Whenever I turn on the news, check a website, or look through a paper, I am constantly reminded by so many people that "THESE ARE TRYING TIMES", "IT'S ONLY GOING TO GET WORSE", and "JUST GIVE IN NOW TO THE INEVITABLE DOOM". The economy is fighting to come back, people hate people, we are fighting loosing battles everywhere in defense of freedom (something that too many of us take for granted), and most of those in power can only seem to resort to petty arguments over inconsequential things.
It should not surprise us, then, that we live and breathe for our teams - especially those who are making fairy-tale-like runs to best the proverbial Goliaths of their sport. This fight, this struggle, this battle which we every-day Joe's feel like we are waging by proxy, is one of the last tangible things we have to motivate us to face the next day's earthly and all-too-real issues.
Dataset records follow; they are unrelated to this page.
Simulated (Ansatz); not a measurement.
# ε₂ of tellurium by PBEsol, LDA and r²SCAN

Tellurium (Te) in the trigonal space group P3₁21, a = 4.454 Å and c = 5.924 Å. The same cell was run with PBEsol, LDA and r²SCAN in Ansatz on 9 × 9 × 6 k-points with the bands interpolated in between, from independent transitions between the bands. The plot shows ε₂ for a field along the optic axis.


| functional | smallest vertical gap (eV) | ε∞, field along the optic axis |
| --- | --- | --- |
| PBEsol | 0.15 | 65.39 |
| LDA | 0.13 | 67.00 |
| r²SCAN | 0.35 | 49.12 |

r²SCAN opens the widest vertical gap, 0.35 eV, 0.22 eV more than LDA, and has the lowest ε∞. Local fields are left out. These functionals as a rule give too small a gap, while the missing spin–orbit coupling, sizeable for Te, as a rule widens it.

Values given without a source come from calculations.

I'm a Kansas Jayhawk, born and bred. I have rooted for the 'Hawks for as long as I can remember, and too have memories of the ups and the downs. That famous buzzer-beating-shot? I was jumping up and down, screaming in joy. The loss to VCU? I was standing, still and quiet, heartbroken. The oddity of being a Kansas fan is that, in both situations, you are never surprised. We simultaneously expect both the best and the worst to happen. Being a Jayhawk fan isn't just liking a team, it is a completely different state of mind. We expect our team to do their best, play their hardest, and leave everything they can on the court. And when they don't? We are bitterly disappointed in them, and have to constantly remind ourselves that there will be another team and another season.
I think that it is the similarities between this and our lives that make March, and sports in general, so important to us. During the regular season (non-conference play included) approximately 293,400 individual tickets were sold for the Men's Basketball games at Allen Fieldhouse. Last Thursday night, on CBS alone (not counting cable networks showing other games), viewing topped out at 7.01 million. Saturday night? 10.24 million viewers. Watching a game. On TV.
Sports are important. Basketball is important. March is VERY important. There is a sense of connection that we have with the teams we root for, whether they are life-long commitments or Cinderella picks. We live through the player's trials. When Darnell Jackson's mom died, the Jayhawk ranks closed quickly for support.
When Thomas Robinson's mother died, the Lawrence community, Jayhawks everywhere, and college basketball fans around the country lent their support in any way they could. These players, mere boys, fight for us, bleed for us, struggle for us, and we are grateful.
We are grateful for the moments in the sun. We are grateful for the moments of joyful escape. We are even grateful for the moments of failure, because it just proves that they are human, just like we are. We are grateful, and we look forward to the next season, the next game, the next flight or fall, because it gives another day to look forward to.